Whenever I see a film version of Agatha Christie’s murder stories that takes place in a holiday resort, I get jealous, not because I would like to be the new Poirot or the modern Miss Marple, but because it all takes place in a time when going on holiday meant that you didn’t have to share the same place with hundreds, if not thousands, of other holidaymakers. It looks as if the world was a different place then. A place devoid of oppressive commercialism and leisurewear in bad taste, no flip-flops, t-shirts in neon colours with text printed on them in bad spelling, or even worse, with bad advertising. It was also a place where you could actually see a sight that was worth looking at.
Granted, going to the toilet was a bit different in those days, some would call it unhygienic or  a downright health hazard, but at least it added to the adventure. Nowadays we would like to experience everything in as sterile an environment as possible, simply because we have been made to fear bugs. Consequently, we find the bathrooms at the sights more important than the sights themselves. Quite often people have better recollections of the facilities than of what they came there for in the first place. If there are any sights to speak of anyway.
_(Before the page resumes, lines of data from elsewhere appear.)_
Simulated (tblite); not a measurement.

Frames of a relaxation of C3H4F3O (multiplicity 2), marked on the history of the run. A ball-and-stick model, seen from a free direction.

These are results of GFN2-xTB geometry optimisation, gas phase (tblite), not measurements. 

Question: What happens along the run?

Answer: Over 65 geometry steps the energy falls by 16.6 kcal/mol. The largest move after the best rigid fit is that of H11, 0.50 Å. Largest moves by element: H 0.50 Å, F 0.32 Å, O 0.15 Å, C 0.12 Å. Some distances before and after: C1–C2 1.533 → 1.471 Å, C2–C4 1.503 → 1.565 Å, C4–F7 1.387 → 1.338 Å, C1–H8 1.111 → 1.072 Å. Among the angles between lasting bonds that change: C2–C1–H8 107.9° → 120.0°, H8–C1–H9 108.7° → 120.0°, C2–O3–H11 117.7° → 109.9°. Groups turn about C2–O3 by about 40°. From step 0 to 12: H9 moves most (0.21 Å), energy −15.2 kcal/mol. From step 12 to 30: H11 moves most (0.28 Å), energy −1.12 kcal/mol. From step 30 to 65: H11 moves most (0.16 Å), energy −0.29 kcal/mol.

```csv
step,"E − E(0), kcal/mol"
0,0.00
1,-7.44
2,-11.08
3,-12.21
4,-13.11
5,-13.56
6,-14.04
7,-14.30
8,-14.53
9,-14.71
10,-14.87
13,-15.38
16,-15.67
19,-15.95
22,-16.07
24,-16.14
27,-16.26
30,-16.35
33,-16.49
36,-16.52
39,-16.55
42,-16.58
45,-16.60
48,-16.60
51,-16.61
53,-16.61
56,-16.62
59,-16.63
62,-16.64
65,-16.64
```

During my travels around Europe, the U.S.A and the Caribbean, I have noticed that tourists don’t need real sights anymore. Just the remark about a place that it attracts thousands of tourists is reason enough for the modern day traveller to go there too. Once there may have been a real reason to go to a place and have a look at what happened there, but that is no longer necessary. I find The Cannery in Monterey a good example of this. What once was a place where fish was put into cans, now is a tourist resort. A place with a lot places where you can eat or where you can buy souvenirs you don’t really want or get that designer t-shirt. Okay, you will see pictures of the old community living there, according to people like John Steinbeck a tough crowd who struggled to make a living in dreadful conditions. There’s nothing left of it now. It’s just a place that tourists flock to. Why do you even go there? The answer is simple, because the others go there, it’s a place tourists visit, so you go there too.
The same thing can be found in the Caribbean. Visit places like St. Thomas or St. Kitts and you know what I mean. Those islands are visited by thousands of people who go on cruises. Is there a lot that you can enjoy as a tourist? There may be, but unfortunately, you will have to pass through those blasted harbour entrances first, the modern shopping centres in mock traditional Caribbean style where they try to rob you of your hard earned cash by constantly inviting you into air-conditioned jewellery stores, perfume stores or souvenir shops. They may even throw in some shops where you can buy a new pair of far too expensive designer sunglasses. In the towns immediately outside those shopping precincts, life for the locals is exactly like the life people live anywhere else, small shops are struggling to survive and half the people you meet look bored because they are forced to go outside, whereas they would prefer to spend time behind their flickering screens. The locals are just as addicted to their smart phones as most of the visiting tourists are. Sure, you can make a taxi tour of the islands, that beats shuffling through the jewellery stores, but what they do is, show you places where there used to be something important, but which is no longer there. The building may be standing there, but the main activities have been moved to another place, most likely to some country in the Far East. Eventually, you will end up at the shopping precinct at the harbour again.
The most extreme example of a place being destroyed by tourism is Venice. They even made a documentary about it. The place attracts millions of tourists a year who all come to experience Venice as it used to be. It has been turned into a big show. As soon as the tourists leave at night, a large part of the people supposedly living there, leave for their homes in other places. Their lives consist of catering to the tourists who overrun the city during the day, but who leave at night. The so-called locals don’t want to live there anymore, so the city is slowly turning into a ghost town. Even the carnival, which used to be the cultural highlight of the year has been taken over by people who just perform shows in the streets depicting what carnival was like in the past, just to entertain tourists.
I guess that what I’m trying to say is that as soon as a place gets mentioned as a famous tourist destination, the essence of the place gets sucked out of it, and commercialism turns it into something not really worth visiting. You can buy jewellery in any big city, and you can get fast food in the tiniest of villages, so why go to those tourist traps. The only things you will experience there are the attempts to let you hand over your money, while giving you something mediocre at best in return. Would you really like to enjoy the old sights? Then read an old book. Some of the Agatha Christie novels may be a good starting point.